In a dramatic market meltdown, the Pakistan Stock Exchange (PSX) was forced to halt trading on Thursday after its frontline KSE-100 index plunged by 7.2%. The fall triggered automatic circuit breakers, marking the steepest single-day drop in over two years. Meanwhile, Pakistan’s Karachi-30 Index has fallen 10% in just two trading sessions.
This comes just a day after markets were rattled by panic selling in response to India’s Operation Sindoor — a precision military strike on terror camps in Pakistan and Pakistan-occupied Jammu & Kashmir following the Pahalgam terror attack that killed 26 civilians.
Although the PSX had shown signs of early recovery on Thursday, surging by 1.7% during opening trades, those gains were erased by midday. By 1 PM, the market saw a sharp sell-off, leading to a 7.2% crash and subsequent halt in trading.

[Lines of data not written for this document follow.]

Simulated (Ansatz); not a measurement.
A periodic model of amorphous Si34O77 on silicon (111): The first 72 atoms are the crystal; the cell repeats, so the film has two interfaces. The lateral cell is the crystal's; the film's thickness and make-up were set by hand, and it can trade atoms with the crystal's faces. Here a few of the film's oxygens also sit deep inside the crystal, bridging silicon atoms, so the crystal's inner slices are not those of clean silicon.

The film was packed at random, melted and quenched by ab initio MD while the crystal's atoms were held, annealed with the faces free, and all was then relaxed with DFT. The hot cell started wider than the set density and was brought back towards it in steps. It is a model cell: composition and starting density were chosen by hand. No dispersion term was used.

On Wednesday, the KSE-100 index had already tanked 5.78%, or 6,560.82 points — one of the worst single-day declines in PSX’s history. The back-to-back plunges highlight growing investor anxiety over regional instability and the risk of prolonged geopolitical conflict.
In stark contrast, Indian equity markets remained resilient. On Thursday, the BSE Sensex rose 88.92 points to 80,835.70, while the Nifty50 hovered around 24,421.75 — reflecting investor confidence in India’s internal stability despite the regional tensions.